A: If you drive your car backwards you get better mileage.
B: Well, I tried that, but my field of view is pretty crappy in the mirror, and the controls are non intuitive.
A: Well, your shitty car design isn't my problem.
Look, whenever you're trying to change someone's behavior, you are engage in marketing. This is an important skill in the startup world.
If you told your customer "our solution is better" and he responds "your solution sets my house on fire", you DO NOT WIN POINTS by telling him that he should get a better house.
You just lost the sale.
Not only that, you made yourself look like an ass.
If you want to sell closures, and the fact that pretty much all debuggers don't make using closures easy, this is not the rest of the world's problem - it is a legitimate reason for folks NOT TO USE CLOSURES. You either have to solve it, work around it, or realize that you're not going to sell the "use closures" meme.
That is a straw man argument with a splash of FUD.
Point the first: You are making the implication (intentional or otherwise) that closures are backward and that objects are the correct way to structure a program.

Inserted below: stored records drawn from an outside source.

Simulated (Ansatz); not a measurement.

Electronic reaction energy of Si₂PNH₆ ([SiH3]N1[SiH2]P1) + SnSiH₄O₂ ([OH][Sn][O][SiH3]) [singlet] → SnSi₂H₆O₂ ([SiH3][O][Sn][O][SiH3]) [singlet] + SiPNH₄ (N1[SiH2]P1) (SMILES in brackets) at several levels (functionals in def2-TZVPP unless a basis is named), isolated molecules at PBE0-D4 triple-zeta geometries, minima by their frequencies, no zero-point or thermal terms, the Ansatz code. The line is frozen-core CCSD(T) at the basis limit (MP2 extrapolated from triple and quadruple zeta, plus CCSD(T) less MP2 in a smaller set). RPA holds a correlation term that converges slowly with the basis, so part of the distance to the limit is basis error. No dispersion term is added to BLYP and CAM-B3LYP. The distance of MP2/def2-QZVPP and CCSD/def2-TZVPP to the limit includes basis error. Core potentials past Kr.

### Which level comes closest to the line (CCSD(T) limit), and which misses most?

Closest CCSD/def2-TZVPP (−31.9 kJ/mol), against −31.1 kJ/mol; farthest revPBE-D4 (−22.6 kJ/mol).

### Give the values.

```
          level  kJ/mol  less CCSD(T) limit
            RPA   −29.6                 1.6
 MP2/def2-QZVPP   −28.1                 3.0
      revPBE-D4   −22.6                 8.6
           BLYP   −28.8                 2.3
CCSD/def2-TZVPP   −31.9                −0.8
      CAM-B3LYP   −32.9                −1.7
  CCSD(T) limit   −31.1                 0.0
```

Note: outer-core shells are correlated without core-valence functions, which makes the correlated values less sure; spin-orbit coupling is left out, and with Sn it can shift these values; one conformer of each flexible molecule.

In any language I have used that has supported closures, they are not backwards. Indeed, the languages that support both closures and objects, closures are a well supported and idiomatic tool that is often used (for reference: C# 3+, Python, JavaScript, F#)
Point the second: "...the fact that pretty much all debuggers don't make using closures easy...". Every language I have used that supports closures supports debugging closures with the exact same ease as any other function. If you can pause your program and introspect a function, you can also introspect a closure.
If your are claiming that you can't introspect it from a repl, well you can't introspect any other function from the repl without additional debugging tools or instrumenting the code either.
This is a perfectly valid response if this was LTU or comp.compilers, but here on hacker news only a small percentage of us are actually in a position to "fix our language implementation".
Know your audience! If you are talking to language users (not makers), this comment just... well,
> If you are talking to language users (not makers)[…]
In a sense, each time we write a function or an object, we are language makers. Too bad we don't considers ourselves as such, because makers actually bend the languages to their needs, rather than the other way around. Users limit themselves to a limited, defined, approved set of techniques (like function and object definitions).
I think any programmer worth it's salt should try and consider himself a bit of a maker. Not to play the Sorcerer's Apprentice, but at the very least to have the idea to call an actual Sorcerer for help.